Looking Ahead to South Asia in 2013

In the coming year, the greater South Asia region will undergo significant changes. In advance of these transitions, the South Asia Center invited experts and Center supporters and contributors to share their predictions for the region in the coming year as well as offer advice for the second Obama administration on how best to approach greater South Asia (including Iran and Afghanistan).

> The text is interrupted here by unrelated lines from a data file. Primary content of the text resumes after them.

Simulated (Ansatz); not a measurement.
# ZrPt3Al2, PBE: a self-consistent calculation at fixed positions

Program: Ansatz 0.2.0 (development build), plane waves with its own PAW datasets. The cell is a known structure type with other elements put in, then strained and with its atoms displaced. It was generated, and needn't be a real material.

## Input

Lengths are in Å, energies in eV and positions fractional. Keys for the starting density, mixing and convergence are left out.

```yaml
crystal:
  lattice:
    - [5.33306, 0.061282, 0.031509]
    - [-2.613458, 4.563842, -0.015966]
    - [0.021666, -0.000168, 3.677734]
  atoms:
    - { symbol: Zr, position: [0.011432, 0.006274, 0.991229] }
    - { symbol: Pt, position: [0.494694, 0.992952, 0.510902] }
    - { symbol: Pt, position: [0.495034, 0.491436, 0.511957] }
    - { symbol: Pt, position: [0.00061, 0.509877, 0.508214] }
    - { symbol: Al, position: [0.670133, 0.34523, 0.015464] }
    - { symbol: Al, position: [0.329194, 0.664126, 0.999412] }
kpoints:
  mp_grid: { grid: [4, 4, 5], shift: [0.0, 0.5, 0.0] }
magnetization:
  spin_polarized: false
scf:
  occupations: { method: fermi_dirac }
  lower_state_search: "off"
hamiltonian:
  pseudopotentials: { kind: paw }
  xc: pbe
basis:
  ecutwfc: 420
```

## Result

M.J. Akbar, Editor-in-Chief, The Sunday Guardian
Huma Haque, South Asia Center Assistant Director, Atlantic Council
Sunjoy Joshi, Director, Observer Research Foundation
Shuja Nawaz, South Asia Center Director, Atlantic Council
Barbara Slavin, Resident Senior Fellow, Atlantic Council
Moeed Yusuf, South Asia Adviser, United States Institute of Peace


2013 Predictions

M.J. Akbar
Every election changes the government; even those who are re-elected are never quite the same as in their first incarnation. Barack Obama, for instance, does not need to keep that constant watch behind his back which gave him such a crick in the election campaign. Release from such cares will not necessarily make him careless, but it will certainly free his options particularly in the minefields of foreign policy. Bangladesh, India and Pakistan are already in election mode. A lot of 2013 will be spent on a watching brief, and the rest in that interweave of overture, curiosity, exploration and disappointment or relief that defines any new or renewed relationship. There is little doubt that the three bands of Asia – West, south-Central and East – will occupy Washington more than any other part of the world, not least because they consist of two active war zones and one of confrontation. But it may make sense to concentrate on West Asia in 2013, and pitch the diplomatic tents in South-Central in the preordained year of 2014, when NATO begins to evacuate from Afghanistan. South Asia abhors a vacuum as much as nature, so there is some hard work. 2013 is the time to think ahead, and 2014 the moment to act. 

Huma Haque
Pakistan’s focus will carry on looking outward, as it evaluates its relationship with its immediate neighbors and the US, and will continue to lose sight of domestic issues, such as growing sectarian violence, the dismal state of education and lack of access to basic services for the majority of the country.   The US-Pakistan relationship is finally back on a seemingly positive trajectory and barring any big incidents will remain stable. In an effort to not seem too eager and have questionable intentions, Pakistan will stay at an arm’s length during the Afghan transition. And, opening the border between India and Pakistan could be the calling card for stability and peace building; people are eagerly awaiting the free flow of goods and people across the border. This could do wonders for both economies.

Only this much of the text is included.